People carry the coffin of Libya's opposition military commander General Abdel Fatah Younis
Source: Press TV
The UK government's support for Libyan fighters battling forces loyal to Muammar Gaddafi has hit a snag after a bitter internal feud emerged among opposition front.
The crisis centers around the shocking assassination of the revolutionaries' most senior army commander, who was killed by militia within the anti-Gaddafi camp.
The National Transitional Council's (NTC) oil minister said that General Abdel Fatah Younis had been shot dead by the militia within the opposition.
The revelation provokes fears of future unrest and instability among those fighting the old regime.
It also will raise doubts over the wisdom of the British government's decision last week to recognize the revolutionaries' transitional government officially, declaring that it had proved its democratic credentials.
Only a day later, the bullet-riddled and burnt bodies of Younis and two of his aides were found dumped on the outskirts of Benghazi, the opposition's stronghold.
The news of the deaths led to outbreaks of violence in Benghazi on Friday, with troops loyal to the General and members of the large and powerful tribe to which he belonged, the Obeidis, vowing retribution.
The killings came at a difficult time for Prime Minister David Cameron and his coalition government, which also ordered diplomats of the Tripoli regime to leave the UK.
Labor party's former defense secretary Bob Ainsworth said that the murder and the identities of the killers were evidence that the government had not thought through its policy in Libya.
"One of the biggest risk factors in this was our lack of understanding of the people we were working with and I think that lack of understanding still stands," he said.
Bob Stewart, the Tory MP and former British United Nations Commander in Bosnia, said he feared the Libyan conflict would end with "a government we don't like and us getting the blame".
Labor MP John McDonnell called for a peace conference between Gaddafi and the opposition to be enforced.
"The government is treading on a path that is extremely uncertain," he said.

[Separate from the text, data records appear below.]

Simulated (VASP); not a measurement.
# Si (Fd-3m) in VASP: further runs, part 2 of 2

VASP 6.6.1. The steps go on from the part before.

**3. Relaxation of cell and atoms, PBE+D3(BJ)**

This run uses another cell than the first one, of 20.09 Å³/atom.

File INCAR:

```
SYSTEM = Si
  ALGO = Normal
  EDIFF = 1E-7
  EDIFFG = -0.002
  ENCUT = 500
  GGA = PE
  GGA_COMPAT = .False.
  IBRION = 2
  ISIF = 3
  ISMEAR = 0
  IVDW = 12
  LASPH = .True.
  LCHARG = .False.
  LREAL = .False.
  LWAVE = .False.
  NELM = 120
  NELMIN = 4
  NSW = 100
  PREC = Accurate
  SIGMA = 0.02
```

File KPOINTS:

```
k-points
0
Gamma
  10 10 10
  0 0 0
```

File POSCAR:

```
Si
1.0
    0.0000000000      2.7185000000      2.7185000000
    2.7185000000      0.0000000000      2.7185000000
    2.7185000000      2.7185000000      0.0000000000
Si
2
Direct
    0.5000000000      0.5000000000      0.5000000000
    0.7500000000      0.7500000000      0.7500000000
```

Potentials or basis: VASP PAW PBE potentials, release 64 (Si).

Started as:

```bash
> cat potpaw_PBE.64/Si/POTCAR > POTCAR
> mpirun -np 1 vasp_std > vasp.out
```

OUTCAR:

"It is dealing with people of whom it has very little knowledge and this is just an example of the potential there is for disunity", added McDonnell.
In Tripoli, Gaddafi's spokesman, Moussa Ibrahim, mocked British support for the revolutionaries, declaring: "It is a nice slap [in] the face [for] the British that the [rebel] council that they recognized could not protect its own commander of the army."